Elasticsearch uses wrong Case Folding for Unicode Characters

In one of my project, I am trying to use Elasticsearch (1.7) to query data. But, It returns different result for unicode characters depending on if they are uppercased or not. I try to use icu_analyzer to get rid of problem.

Here is a small example to demonstrate my problem. My index is like this,

$ curl -X PUT http://localhost:9200/tr-test -d '
{
  "mappings": {
    "names": {
      "properties": {
        "name": {
          "type": "string"
        }
      }
    }
  },
  "settings": {
    "index": {
      "number_of_shards": "5",
      "number_of_replicas": "1",
      "analysis": {
        "filter": {
          "nfkc_normalizer": {
            "type": "icu_normalizer",
            "name": "nfkc"
          }
        },
        "analyzer": {
          "my_lowercaser": {
            "tokenizer": "icu_tokenizer",
            "filter": [
              "nfkc_normalizer"
            ]
          }
        }
      }
    }
  }
}'

Here is a test data to demonstrate my problem.

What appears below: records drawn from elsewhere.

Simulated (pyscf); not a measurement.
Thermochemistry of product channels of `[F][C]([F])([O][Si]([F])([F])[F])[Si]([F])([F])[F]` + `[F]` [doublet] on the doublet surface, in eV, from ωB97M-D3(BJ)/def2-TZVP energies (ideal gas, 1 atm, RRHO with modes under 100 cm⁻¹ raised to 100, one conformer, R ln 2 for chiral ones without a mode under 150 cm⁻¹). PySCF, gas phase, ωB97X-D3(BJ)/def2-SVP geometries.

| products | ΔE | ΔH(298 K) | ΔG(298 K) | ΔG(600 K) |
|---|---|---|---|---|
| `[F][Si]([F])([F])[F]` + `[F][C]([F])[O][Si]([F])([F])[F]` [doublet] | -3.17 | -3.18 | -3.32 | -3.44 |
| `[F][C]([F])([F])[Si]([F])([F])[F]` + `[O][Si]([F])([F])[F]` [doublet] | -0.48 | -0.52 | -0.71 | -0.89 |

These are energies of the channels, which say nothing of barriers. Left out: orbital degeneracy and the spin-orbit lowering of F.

$ curl -X POST http://10.22.20.140:9200/tr-test/_bulk -d '
{"index": {"_type":"names", "_index":"tr-test"}}
{"name":"BAHADIR"}'

Here is a similar query. If I query using BAHADIR as query_string, I can easily find my test data.

$ curl -X POST http://10.22.20.140:9200/tr-test/_search -d '
{
  "query": {
    "filtered": {
      "query": {
        "query_string": {
          "query": "BAHADIR"
        }
      }
    }
  }
}'

In Turkish, lowercased version of of BAHADIR is bahadır. I am expecting same result while querying with bahadır. But Elasticsearch cannot find my data. And I cannot fix that with using ICU for analysis. It works perfectly fine if I query with bahadir.

I already read Living in a Unicode World and Unicode Case Folding. But cannot fix my problem. I still cannot make elasticsearch to use correct case folding.

Update

I also try to create my Index like this.

$ curl -X PUT http://localhost:9200/tr-test -d '
{
  "mappings": {
    "names": {
      "properties": {
        "name": {
          "type": "string",
          "analyzer" : "turkish"
        }
      }
    }
  },
  "settings": {
    "index": {
      "number_of_shards": "5",
      "number_of_replicas": "1"
    }
  }
}'

But I am getting same results. My data can be found if I search using BAHADIR or bahadir but it cannot be found by searching bahadır which is correct lowercased version of BAHADIR.

Solution

You should try to use the Turkish Language Analyzer in your setting.

{
  "mappings": {
    "names": {
      "properties": {
        "name": {
          "type":     "string",
          "analyzer": "turkish" 
        }
      }
    }
  }
}

As you can see in the implementation details, it also defines a turkish_lowercase so I guess it'll take care of your problems for you. If you don't want all the other features of the Turkish Analyzer, define a custom one with only turkish_lowercase

If you need a full text search on your name field, you should also change the query method to match query, which is the basic full text search method on a single field.

{
  "query": {
    "match": {
      "name": "bahadır"
    }
  }
}

On the other hand, query string query is more complex and searches on multiple fields allowing an advanced syntax; It also has an option to pass the analyzer you want to use, so if you really needed this kind of query you should have tried passing "analyzer": "turkish" within the query. I'm not an expert of query string query though.